Brief intro
Network cards are getting faster, internet connections are increasingly becoming faster. There are even talks of 1Gbps internet and faster coming available. Oracle RAC can benefit from such developments, but did you know that you could stretch your RAC geographically (well almost) if you wanted to? Well as it turns out, you can! You can already spread your nodes across the city. There are cases of several clients running the extended RAC up to 50 kms!
Before designing, ask yourself why do you want to push this far and why an extended RAC? The answer is pretty simple. There are enough log shipping solutions but they only end up making the RAC environment complex. A second benefit is that you won’t need to worry about the danger of your data being lost in a building fire.
Designing an extended RAC
Let’s take a simple example. We have some of our production and test servers in one building, say Site A, and most of our production servers have been hosted at another building, Site B (a few kilometers away). The cool part here is that everything is connected with FC (Fiber channel). We literally made all of our servers connect to the SAN (which happens to be at the other hosted site). Following is a list of things you should pay attention to for this scenario.
- Keep everything redundant! Public NIC bonding, High Speed Interconnect NIC bonding, dual HBAs (for your SAN)
- Fiber selection: If you are planning longer distances, try to keep dark fibers in consideration, (like Google does).
- Disk Mirroring (Host Based Mirroring CLVM or SLVM, Remote Array Based Mirroring etc)
Mission critical applications running on RAC are usually redundant. Having Dual connections keeps you online. Selecting the Fiber can be an expensive operation if you go for the Dark Fiber. Read this PDF for the FAQs.
How it’s done?
DWDM or Dense Wavelength Division Multiplexing devices need to be place at each geographic end of the nodes, both connected via the dark fiber. So what exactly is WDM? Quoting wikipedia:
…fibre-optic communications, wavelength-division multiplexing (WDM) is a technology, which multiplexes multiple optical carrier signals on a single optical fibre by using different wavelengths (colours) of laser light to carry different signals. This allows for a multiplication in capacity, in addition to making it possible to perform bidirectional communications over one strand of fibre. “The true potential of optical fibre is fully exploited when multiple beams of light at different frequencies are transmitted on the same fibre. This is a form of frequency division multiplexing (FDM) but is commonly called wavelength division multiplexing.”The term wavelength-division multiplexing is commonly applied to an optical carrier (which is typically described by its wavelength), whereas frequency-division multiplexing typically applies to a radio carrier (which is more often described by frequency). However, since wavelength and frequency are inversely proportional, and since radio and light are both forms of electromagnetic radiation, the two terms are closely analogous.

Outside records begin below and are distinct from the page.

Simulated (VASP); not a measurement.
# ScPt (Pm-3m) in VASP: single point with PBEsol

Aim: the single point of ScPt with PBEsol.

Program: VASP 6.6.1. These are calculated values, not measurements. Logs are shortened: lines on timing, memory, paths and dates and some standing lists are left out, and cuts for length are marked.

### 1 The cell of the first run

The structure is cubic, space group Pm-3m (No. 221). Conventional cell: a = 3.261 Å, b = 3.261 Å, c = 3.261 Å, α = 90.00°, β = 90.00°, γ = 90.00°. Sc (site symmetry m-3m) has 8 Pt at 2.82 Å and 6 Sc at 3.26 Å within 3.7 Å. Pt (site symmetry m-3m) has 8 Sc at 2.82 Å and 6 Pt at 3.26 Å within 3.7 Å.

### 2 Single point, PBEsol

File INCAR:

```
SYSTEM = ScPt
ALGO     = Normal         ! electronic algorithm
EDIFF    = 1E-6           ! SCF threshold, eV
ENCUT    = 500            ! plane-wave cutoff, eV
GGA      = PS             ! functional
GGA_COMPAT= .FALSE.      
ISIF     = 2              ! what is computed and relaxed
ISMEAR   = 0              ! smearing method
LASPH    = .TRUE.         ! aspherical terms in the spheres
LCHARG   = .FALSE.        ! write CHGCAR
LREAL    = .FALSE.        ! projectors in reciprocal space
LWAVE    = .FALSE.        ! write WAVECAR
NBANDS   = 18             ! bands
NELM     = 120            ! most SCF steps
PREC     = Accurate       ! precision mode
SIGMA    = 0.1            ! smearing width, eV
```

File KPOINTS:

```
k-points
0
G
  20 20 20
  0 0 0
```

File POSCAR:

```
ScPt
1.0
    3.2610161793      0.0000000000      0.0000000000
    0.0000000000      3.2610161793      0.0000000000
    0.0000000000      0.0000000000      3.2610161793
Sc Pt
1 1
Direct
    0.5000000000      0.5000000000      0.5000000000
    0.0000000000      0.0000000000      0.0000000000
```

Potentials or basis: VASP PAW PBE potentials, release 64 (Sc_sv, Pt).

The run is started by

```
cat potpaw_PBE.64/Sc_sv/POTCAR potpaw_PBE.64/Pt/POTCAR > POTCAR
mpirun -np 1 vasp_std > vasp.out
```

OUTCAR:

Looking At a typical RAC installation:
An Extended RAC would look like this:
The above picture is of a typical RAC, which we have built in the installation series several times. While extended RAC involves factors such as mirrored disks, dark fiber, DWDM device and obviously the distance, there is also a typical array based mirroring (which I haven’t mentioned here) where all of the I/O is sent to one node/site and is mirrored with the other site.
With Oracle 10g Release 2 and onwards, a typical Primary/Primary RAC is the desired solution, but having a 3rd party solution such as Norton. etc. helps elevate the high availability should the two sites fail to connect to each other due to connectivity problems. Obviously, you have several solutions, such as HPSG (Service Guard), Sun Cluster, IBM HACMP or Veritas, but building a typical Oracle stack offers several advantages. Oracle’s support for Linux (with its latest commitment to OS support as well) and the number of nodes (maximum 100 in 10g R2!) makes it an obvious choice to invest in Oracle’s clusterware. So in a typical scenario you could choose to put your OCR, spfileasm, votingdisk on a third site. This will ensure that your extended RAC is up all the time. About the LVMs, current ASM has some limitations that may affect the performance (like full resilvering of the ASM volumes is required should there be a network hiccup and ASM can’t see any volumes, local disks are not read by the ASM as ‘default’) but Oracle’s commitment to RAC does have a lot to offer. Future releases, with increasing bandwidths and reduced prices of the DWDM will help you as a client to make better choices.
Moreover, there is Oracle’s own DataGuard. Fortunately, you can also use regular networks to perform regular maintenance such as upgrades etc. We will try to cover the Streams and DataGuard in upcoming articles.
Conclusion
The Extended RAC solution over DWDM has been tested extensively by both Oracle and HP. The notable and expected scenario is to observable degradation of performance as the distances increase. Over a typical 25 km distance, typical tests conducted by HP (on IP and IPC) showed a considerable degradation of 8% and application degradation fell by 10%. With 50 km it further decreased but we should not forget that the increasing innovation (both on the application front and on the bandwidths) are making all that easier. In addition, one should never forget to understand and tune their application on all levels, (and on all levels: the hardware, disks, I/O, local performance). I have mentioned a globally deployable RAC several times. Someday (not hereto far off) we will also have typical production RAC Appliances on the Virtualized Grid. The face of IT is changing dramatically and soon we will have an extended RAC as a pervasive phenomenon.